King Philip, who saw himself and his mighty empire as custodians of the true faith, reinforced this view. ‘The justice you meted out to the Lutheran corsairs who attempted to occupy and fortify Florida in order to sow the seeds of their wicked sect,’ he informed Menéndez, was ‘fully justified’. In the great battle for the soul of Europe and the future of mankind, North America had become the new front line.10
ON A COLD JANUARY DAY IN 1606, a messenger walked inconspicuously across the cobbles of London’s Strand, carrying a parcel for delivery to an address opposite the Savoy. It was a journey of only a few hundred yards, but one that crossed from one era of history to another. Just beyond Charing Cross lay York House, where, in 1599, the Earl of Essex, ‘a man of great designs’, had been imprisoned for his attempts to rouse Queen Elizabeth’s hesitant government to a heroic war against the ‘tyranny’ of Catholic Spain. A few yards further on was Durham House, once the home of Sir Walter Raleigh, the swashbuckling adventurer who had tried, and failed, to make North America an English colony, and a beachhead for attacking the Spanish empire. Essex had been executed for his rebellious behaviour in 1601. Raleigh was arrested for treason two years later, and now languished in the Tower of London, his bold schemes mere echoes in the empty halls of his great residence.
Past these mausoleums to old follies and glories lay the messenger’s destination, a brand-new, flat-fronted, perpendicular brick building. At each corner stood a tower, soaring as high as the famous lantern or ‘little turret’ atop Durham House, from which Raleigh had once beheld a ‘prospect which is pleasant perhaps as any in the World’.1 This building was the London residence of Robert Cecil, the Earl of Salisbury, the man who had contrived the downfall of these political giants, shaped the emergence of a new regime under a new king, and cemented his astonishing rise by commissioning the turreted edifice soaring overhead.

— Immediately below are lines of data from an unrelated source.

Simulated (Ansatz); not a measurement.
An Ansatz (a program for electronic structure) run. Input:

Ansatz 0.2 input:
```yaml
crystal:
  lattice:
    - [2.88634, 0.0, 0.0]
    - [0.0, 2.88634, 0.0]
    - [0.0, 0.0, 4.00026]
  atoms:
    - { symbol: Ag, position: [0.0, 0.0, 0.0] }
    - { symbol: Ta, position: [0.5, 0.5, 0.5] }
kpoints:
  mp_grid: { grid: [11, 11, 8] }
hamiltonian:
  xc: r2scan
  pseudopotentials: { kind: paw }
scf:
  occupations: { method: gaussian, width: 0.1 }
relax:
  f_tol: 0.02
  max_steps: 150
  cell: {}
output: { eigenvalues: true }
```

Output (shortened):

The messenger knocked on the door, and was admitted to a small antechamber. Being Secretary of State to King James, and the monarch’s most trusted servant, the Earl was daily assailed by crowds of applicants, supplicants, petitioners and messengers competing for his much divided attention, and the antechamber had been especially set aside to receive them.
A clerk entered the room. He approached the messenger, who handed over the parcel. The clerk broke the wax seal and cursorily glanced at a covering letter, addressed to ‘the Right honourable the Earle of Salisbury of his Majestes privie Councell’. It was from Thomas and Edward Hayes, known to Cecil’s staff as ‘projectors’, agents who tipped off the Secretary of State to speculative schemes that might attract a profit or some political advantage. Attached to the letter was a long, formal document. Its title concerned a controversial subject, and marked it for the Secretary of State’s personal attention. It read: ‘Reasons to move the High Court of Parliament to raise a stock for the maintaining of a colony [in] Virginia’.2
The word ‘Machiavellian’ came into currency in England in the early 1600s, and it was Robert Cecil who in the minds of many personified its meaning. One of the Earl of Essex’s servants, defending his master before a commission of inquiry called following the Earl’s fall from grace in 1599, described the Secretary of State as ‘an atheist, a Machiavel’ who literally embodied the warped morality of political opportunism. ‘It was an unwholesome thing to meet a man in the morning which hath a wry neck, a crooked back or a splay foot,’ said the servant, referring to various deformities with which Cecil had suffered from birth.3
Cecil’s cousin and long-time ally Francis Bacon argued that it was these deformities that conferred upon the Secretary of State the callousness and determination a great political operator needs, making him ‘void of natural affection’, and mindful ‘to watch and observe the weakness of others’.4 These were certainly the qualities he had displayed in his dealings with Sir Walter Raleigh.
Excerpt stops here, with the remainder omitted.